Anne Lister (1791-1840) is known to us, in the 21st century, as being the first modern lesbian. She is known as a diarist, an entrepreneur, a woman who “married” another woman and wrote all about it in code. Considerable works have analysed the writings that she left behind after her death, and since 1988 and the publication of Helena Whitbread’s research into Lister’s journals, much of this has centred around her lesbianism and her navigation of it within 19th century English society. Lister is, time and time again, referred to as “masculine” – and while her masculinity has been mined for historical meaning, the specific ways in which this masculinity was constructed have slipped to the sidelines. By this, I mean the specific items of clothing and the attitudes to them that Lister describes in her own words.
There is debate about whether Anne Lister should be referred to as a lesbian, due to different language and conceptions of female same-sex relations during her lifetime. Jack Halberstam (publishing at the time under Judith) presented Lister in Female Masculinity (1998) as an example of a “female husband,” and asserted that “the presumption that [historical masculine women] simply represent early forms of lesbianism denies them their historical specificity and covers over the multiple differences between earlier forms of same-sex desire.”1 I have taken Halberstam’s reading into account, but I believe that lesbianism did have historical relevance in early 19th century Britain. At least, in relation to dress, specific garments or self-presentations may have allowed a lesbian woman at the time to eschew societal constraints even a small amount, while simultaneously stuck in an entirely hetero-normative (and indeed, hetero-necessary) culture.
In this post, I’ll be analysing Lister’s clothing through the descriptions of it that she left behind after her untimely death – in her hidden diaries, and often in code. The volume I draw from the most spans the period of 1816-24: Helena Whitbread’s The Secret Diaries of Miss Anne Lister (2010 edition). While there are other books that translate the diaries and tell Lister’s story, such as Jill Liddington’s Female Fortune: Land, Gender and Authority, most descriptions of her clothing are from when she was a younger woman. This is the period before that which is told in the TV series Gentleman Jack. Anne Lister’s worries about her clothing were at their peak before she became an heiress, and before she knew Ann Walker.

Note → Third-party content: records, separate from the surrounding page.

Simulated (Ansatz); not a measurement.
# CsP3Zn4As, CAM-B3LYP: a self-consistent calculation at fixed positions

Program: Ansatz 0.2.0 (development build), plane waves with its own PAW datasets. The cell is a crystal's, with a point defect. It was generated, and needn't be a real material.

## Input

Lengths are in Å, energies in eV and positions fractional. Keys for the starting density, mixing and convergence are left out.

Lister always wore black, a trait which has been much-speculated. This post will analyse what this meant to Lister, and how it can be seen as part of her lesbian identity. I will be posting about other aspects of her dress in the future.
“Went in black silk, the 1st time to an evening visit. I have entered upon my plan of always wearing black.” – Anne Lister, 2nd September 1817.2
Through the 19th century male clothing transformed into being almost entirely made up of black or dark shades. It was a trend which began after the French revolution and the consequent neoclassical style of dress, which subdued the colour and pattern fashionable in the 18th century.3 This settled fully by the 1830s, where “one can see colour die [in men’s dress], garment by garment, in a very few years.”4 Female clothing, however, soon grew out of the sobriety of these years and colour was expected for upper-class women. Anne Lister’s adoption of an entirely black wardrobe has been discussed by many, but most of the time it is equated to masculinity. Rebecca Jennings, in A Lesbian History of Britain: Love and Sex Between Women Since 1500, explains that “As she grew older, Lister increasingly adopted a masculine style, dressing entirely in black and assuming ‘gentlemanly’ manners.”5 While this may be true, it is oversimplified. There are multiple reasons for Lister’s decision to wear black and, while the colour may be masculine in comparison to other, more brightly coloured female garments, the items that Lister describes as being black are feminine in fabric and form. On the 9th April 1823, Lister describes an outfit she wore: “My dyed satin made into a slip. A striped black gauze over it, prettily trimmed around the bottom. Blond around the top. I looked very well.”6 While her outfit is indeed black, it is still “prettily trimmed.” Trimmings were not a staple in Lister’s wardrobe but they definitely were not absent. It is a nod to the femininity that she, as an upper-class socialising woman, was expected to exude.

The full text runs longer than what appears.